BLACKHAWK DOWN: Confessions of A Dirty Shirt

Hey y'all, it got hot today, yeah, we didn't escape the record-breaking "last gasp of summer" and are roasting in Seattle.

My shirt hasn't been washed in a month. I use it for a napkin. Who has energy to go get one? All the meals I've had are wiped on it. It resembles a Jackson Pollock painting...a volunteer may come Friday to help. I've never been this filthy before, outside of backpacking trips...and even then we could always find high country lakes to splash about in...i really stink but am too weak to shower or bathe and the place hasn't been retrofitted with grab bars and stuff yet. I'm disgusting. Laundry room is way down in the parking garage. For the entire building, three old washers, two dryers, none of them accessible. Guinea pig cages are cleaner. (And always will be, if we have to make a choice with precious little energy.)

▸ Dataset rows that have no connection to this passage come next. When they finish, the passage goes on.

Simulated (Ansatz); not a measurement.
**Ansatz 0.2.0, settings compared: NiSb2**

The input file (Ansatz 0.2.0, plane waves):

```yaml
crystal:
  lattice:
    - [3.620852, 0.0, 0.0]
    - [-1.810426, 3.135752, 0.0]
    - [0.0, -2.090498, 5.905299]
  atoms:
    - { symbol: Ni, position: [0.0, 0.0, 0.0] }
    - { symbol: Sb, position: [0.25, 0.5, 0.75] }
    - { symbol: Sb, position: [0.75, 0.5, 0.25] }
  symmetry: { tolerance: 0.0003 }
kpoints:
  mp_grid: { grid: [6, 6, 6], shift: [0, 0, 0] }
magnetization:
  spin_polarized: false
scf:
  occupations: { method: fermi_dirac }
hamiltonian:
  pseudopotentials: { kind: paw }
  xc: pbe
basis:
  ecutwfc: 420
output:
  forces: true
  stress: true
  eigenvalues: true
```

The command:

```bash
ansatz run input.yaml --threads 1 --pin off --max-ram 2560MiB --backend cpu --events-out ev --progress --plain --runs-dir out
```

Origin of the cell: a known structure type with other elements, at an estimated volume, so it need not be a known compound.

There's no photos with this post, just felt like rambling about tiny things...little losses and amusements, the cultural vocabulary POI and I are developing...he's a Veteran of the U.S. Military, so whenever i fall down in the apartment and he hears a 
Ka-LUMP! it's usually followed by a puny: "Blackhawk Down."
(In reference to the 1993, tragedy in Mogadishu, Somalia, in which 2 Blackhawk helicopters were shot down...)  POI and I watch lots of documentaries and military films together because he explains, too often first-person, the nuances and subtleties sacrificed by our Service men and women: those who served and those serving now...his co-worker pitches for the "Wounded Warriors" softball team and is the only amputee on the team who made his own prosthetic leg. They received a standing ovation after playing First Responders of Boston following the Boston Marathon Bombing once children amputees joined them on the field at historic Fenway Park...it was amazing - and he totally had the coolest leg out there! We are so proud of him. 

It's still 9/11, isn't it?  Are we at war in Syria yet? I checked "The Daily Show" from last night, but am afraid of The Nightly News.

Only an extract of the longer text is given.